Lones Seiber, writing for American Heritage, documented what happened next:
Encouraged by his initial success, Cantrell began what would become a ten-year reign as the king of McMinn politics. In subsequent elections, ballot boxes were collected from the precincts and the results tabulated in secret at McMinn County Jail in Athens. Opposition poll watchers were labeled as troublemakers and ejected from precinct houses.
The 1940 election sent George Woods, a plump and affable Etowah crony of Cantrell, to the state legislature. Woods promptly introduced “An Act to Redistrict McMinn County.” It reduced the number of voting precincts from twenty-three to twelve and cut down the number of justices of the peace from fourteen to seven. Of these seven, four were openly Cantrell men. When Gov. Prentice Cooper signed Woods’s bill into law on February 15, 1941, effective Republican opposition died in McMinn County.
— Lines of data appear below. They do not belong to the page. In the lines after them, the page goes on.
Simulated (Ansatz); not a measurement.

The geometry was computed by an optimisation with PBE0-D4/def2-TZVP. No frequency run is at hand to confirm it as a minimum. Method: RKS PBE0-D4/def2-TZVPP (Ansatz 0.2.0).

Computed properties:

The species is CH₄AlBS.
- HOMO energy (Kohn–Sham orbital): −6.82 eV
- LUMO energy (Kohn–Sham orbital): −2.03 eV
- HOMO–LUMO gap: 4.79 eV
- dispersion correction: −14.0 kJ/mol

McMinn County Court, which was still dominated by Republicans, directed the county to purchase voting machines. The Cantrell Democrats countered by having Woods get a bill passed in Nashville abolishing the court and then selling the machines to “save the county money.” Department of Justice records show investigations of electoral fraud in McMinn County in 1940, 1942, and 1944 —all without resolution.
At the same time, corrupt Democrat law enforcement started harassing returning GIs – making a habit of picking up GIs and fining them heavily for most anything. They were, as witness Bill White related, “…kind of making a racket out of it.”
“After long hard years of service—most of us were hard-core veterans of World War II—we were used to drinking our liquor and our beer without being molested. When these things happened, the GIs got madder—the more GIs they arrested, the more they beat up, the madder we got,” said Mr. White.
In the early months of 1946, the GIs decided in secret meetings to field a slate of their own candidates for the August elections. In May they formed a nonpartisan political party.
Mr. Seiber, who witnessed the events as a seven-year old child, related that “the veterans fielded candidates for five offices, but interest centered on the race for sheriff between Knox Henry, who had served in the North African campaign, and Paul Cantrell. Since the 1936 election Cantrell had gone on to the legislature as state senator and installed Pat Mansfield as sheriff of McMinn County. A big, jovial sometime engineer for the Louisville & Nashville, Mansfield had done very nicely for himself during his term of office: his four years as sheriff had netted him an estimated $104,000. But now, in 1946, Cantrell was running for sheriff and Mansfield for state senator.”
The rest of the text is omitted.